Okwui Enwezor begins the essay for "David Adjaye: Form, Heft, Material" without equivocation. It opens with the image of a slave ship and a teeming slum, squarely placing Adjaye's work within the frame of reference of the dialectics of postcolonialism. The slave ship and the Antillean slum come courtesy of the two epigraphs Enwezor introduces, the first from Paul Gilroy's landmark 1993 study of the African diaspora, The Black Atlantic: Modernity and Double Consciousness, the other from Aimé Césaire's historic poem Notebook of a Return to the Nativeland. "The image of the ship--a living, microcultural, micro-political system in motion," as Gilroy describes it, abuts Césaire's vivid and startling characterization of the profuse and prolific Caribbean community, "this throng detoured / from its cry of hunger, of poverty, of revolt, of hatred, / this throng so strangely chattering and mute." These powerful images serve to introduce the importance of the social and political dimensions of Adjaye's work, investing further nuance to the concepts of "form, heft, and material" than might otherwise be suggested by the exhibition's title.
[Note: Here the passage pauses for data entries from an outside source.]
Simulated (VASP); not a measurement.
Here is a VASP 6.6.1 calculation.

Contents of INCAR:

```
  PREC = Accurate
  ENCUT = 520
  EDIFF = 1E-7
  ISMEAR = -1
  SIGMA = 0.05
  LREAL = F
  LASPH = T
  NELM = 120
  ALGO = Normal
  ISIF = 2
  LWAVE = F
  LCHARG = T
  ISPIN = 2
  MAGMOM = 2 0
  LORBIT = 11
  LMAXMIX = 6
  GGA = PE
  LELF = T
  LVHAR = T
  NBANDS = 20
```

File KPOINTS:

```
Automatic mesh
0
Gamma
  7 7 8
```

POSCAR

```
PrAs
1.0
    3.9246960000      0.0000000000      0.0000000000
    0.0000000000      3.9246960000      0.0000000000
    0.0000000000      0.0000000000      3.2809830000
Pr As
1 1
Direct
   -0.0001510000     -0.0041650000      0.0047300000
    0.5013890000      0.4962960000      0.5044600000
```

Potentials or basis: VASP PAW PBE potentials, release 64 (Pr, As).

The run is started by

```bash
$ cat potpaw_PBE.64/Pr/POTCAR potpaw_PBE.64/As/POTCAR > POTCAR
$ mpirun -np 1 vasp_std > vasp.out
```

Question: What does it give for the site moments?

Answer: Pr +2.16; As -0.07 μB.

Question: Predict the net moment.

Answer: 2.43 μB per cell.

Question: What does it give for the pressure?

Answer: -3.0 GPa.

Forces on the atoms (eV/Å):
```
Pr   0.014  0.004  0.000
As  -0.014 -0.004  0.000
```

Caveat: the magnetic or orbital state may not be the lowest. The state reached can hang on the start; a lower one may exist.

David Adjaye, Smithsonian National Museum of African American History and Culture Plaza, Washington D.C., Freelon Adjaye Bond & Smith Group. Photo: Adjaye Associates, Smithsonian.

This survey of David Adjaye's work, curated by Enwezor, Director of Munich's Haus der Kunst, where it is currently on view, and Zoë Ryan, the Art Institute of Chicago's Curator of Architecture and Design, comes at a significant juncture in the architect's career, while he is in the midst of constructing two important museums dedicated to the history of the African Diaspora. The Adjaye-designed Smithsonian National Museum of African American History and Culture (NMAAHC), slated to open in 2016, will occupy the last available space on the National Mall, symbolically recognizing the cultural contributions of African Americans to the nation's history. This important and iconic monument comes at long last (petitions and appeals for a national museum dedicated to African-American history had been lodged starting in 1915) and so, too, does the Cape Coast Slavery Museum, currently under construction and sited at the Cape Coast Castle in Ghana, a fortification formerly used in the trans-Atlantic slave trade. Adjaye's work on these long overdue monuments constitutes a sensitive appraisal of what Enwezor identifies as "'gestures of affiliation': modes of belonging that reconceive the scattered trajectories of migrant lives and selves, within seemingly monolithic cultural landscapes."

David Adjaye: Form, Gewicht, Material, Installation view, Haus der Kunst, 2015. Photo: Wilfried Petzi.

Adjaye was born in Tanzania to Ghanaian diplomats, and lived in Egypt, Lebanon, and Saudi Arabia before moving to London at the age of nine. His multicultural, migratory background contributes a unique, cosmopolitan sensibility to his architecture, one that demonstrates an awareness and sensitivity to the complexities of communities and histories. Adjaye also conducts extensive and ongoing research into the understudied field of African architecture; his decade-long project, African Metropolitan Architecture, surveys the architectural heritage of each of Africa's capital cities. Enwezor--born in Nigeria, educated in the United States, director of a German museum--shares this multinational, multicultural perspective, with a particular interest in the African continent, and emphasizes the necessity of the inclusion of African and postcolonial voices within the context of the global art and architectural discourse. "It is indeed extremely fortuitous--appropriate, even," Enwezor writes, "that these two buildings, each of which will contain and carry the weight and power of the testimonies of African slaves and their descendants, as well as the burden of the memories left behind, should be designed by Adjaye."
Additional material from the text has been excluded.